Some 600 people turn out on April 25, 2015 for the annual Anzac Day service at Grangegorman Military Cemetery in Dublin to mark the 100th anniversary of the landings at Gallipoli. The crowd is three times that which usually attends the service and reflects the increased interest in the Gallipoli campaign on the centenary of the military debacle.

The Australian ambassador to Ireland Dr. Ruth Adler and British ambassador to Ireland Dominick Chilcott are both at the ceremony along with diplomatic representatives from both New Zealand and Turkey. The Irish Government is represented by Tánaiste Joan Burton, Minister for Communications, Energy and Natural Rersources Alex White and Minister of State for Communities, Culture and Equality Aodhán Ó Ríordáin. Poems and prayers are recited and ten schoolchildren read out the names of Anzac troops who drowned when the RMS Leinster was torpedoed off the Irish coast on October 10, 1918.

Burton says so many people from all the nations involved in the Gallipoli campaign lost relatives there and it is important that such an event should never happen again.

Ó Ríordáin says his own great-uncle James Sheridan was killed at Gallipoli five days after the landings and now lies for eternity in V Beach Cemetery. He adds that the decade of centenaries has sought to “reawaken the dormant memories, the forgotten, the unspoken and maybe even dispel some of the shame there that might have existed. Like so many other Irish families I too have discovered in recent years to those who fought in World War I as well as those who fought for Irish freedom here”.

A wreath is laid at Grangegorman Military Cemetery on behalf of the people of Ireland by Minister for Communications White.

Later White and the British ambassador unveil at Glasnevin Cemetery eight paving stones commemorating Irish-born soldiers who won the Victoria Cross (VC) during the war. Four of the soldiers involved, Pte. William Kenealy from the Lancashire Fusiliers, Pte. William Cosgrove from the Royal Munster Fusiliers, Capt. Gerald O’Sullivan from the Royal Inniskilling Fusiliers and Sgt. James Somers also from the Royal Inniskilling, won theirs at Gallipoli.

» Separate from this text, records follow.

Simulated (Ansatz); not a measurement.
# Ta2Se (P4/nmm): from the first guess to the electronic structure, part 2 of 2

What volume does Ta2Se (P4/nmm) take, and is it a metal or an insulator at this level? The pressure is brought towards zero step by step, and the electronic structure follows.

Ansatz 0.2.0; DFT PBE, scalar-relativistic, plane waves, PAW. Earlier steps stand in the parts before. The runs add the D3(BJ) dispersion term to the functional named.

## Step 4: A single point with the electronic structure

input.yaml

Among those present at Glasnevin Cemetery is Joe Day, a relation of Corporal William Cosgrove.

At the unveiling ceremony in Glasnevin Cemetery, White reveals that he had two great-uncles who were killed at the Somme. He says a “great silence” had descended on Ireland after the first World War but he hoped that silence has now ended.

Chilcott says nine million soldiers served in the British Imperial Forces during World War I and only 628 were awarded the Victoria Cross, the equivalent of less than one in 10,000 of those who fought. “Those who earn it are certainly the bravest of the brave. These men are very special. That is why we honour them,” he says.

The other Irish VC winners who are honoured with paving stones are Lieuteant George Roupell from the Royal Irish Fusiliers, CSM Frederick Hall from the Canadian (Winnipeg Rifles), Major David Nelson from the Royal Artillery and William Kenny from the Gordon Highlanders.

The paving stones are paid for by the British Government and all 34 awarded to those who were from what is now the Republic of Ireland are placed around the Cross of Sacrifice in Glasnevin Cemetery.

(From: “Hundreds attend Anzac service in Dublin to remember Gallipoli dead” by Ronan McGreevy, The Irish Times, http://www.irishtimes.com, April 25, 2015. Pictured: British Ambassador to Ireland Dominick Chilcott (right) meets Joe Day from Whitegate in Cork, whose grand uncle William Cosgrove VC survived Gallipoli, at the Glasnevin Cemetery commemoration to mark the 100th Anzac anniversary. Photograph: Peter Houlihan/Fennells)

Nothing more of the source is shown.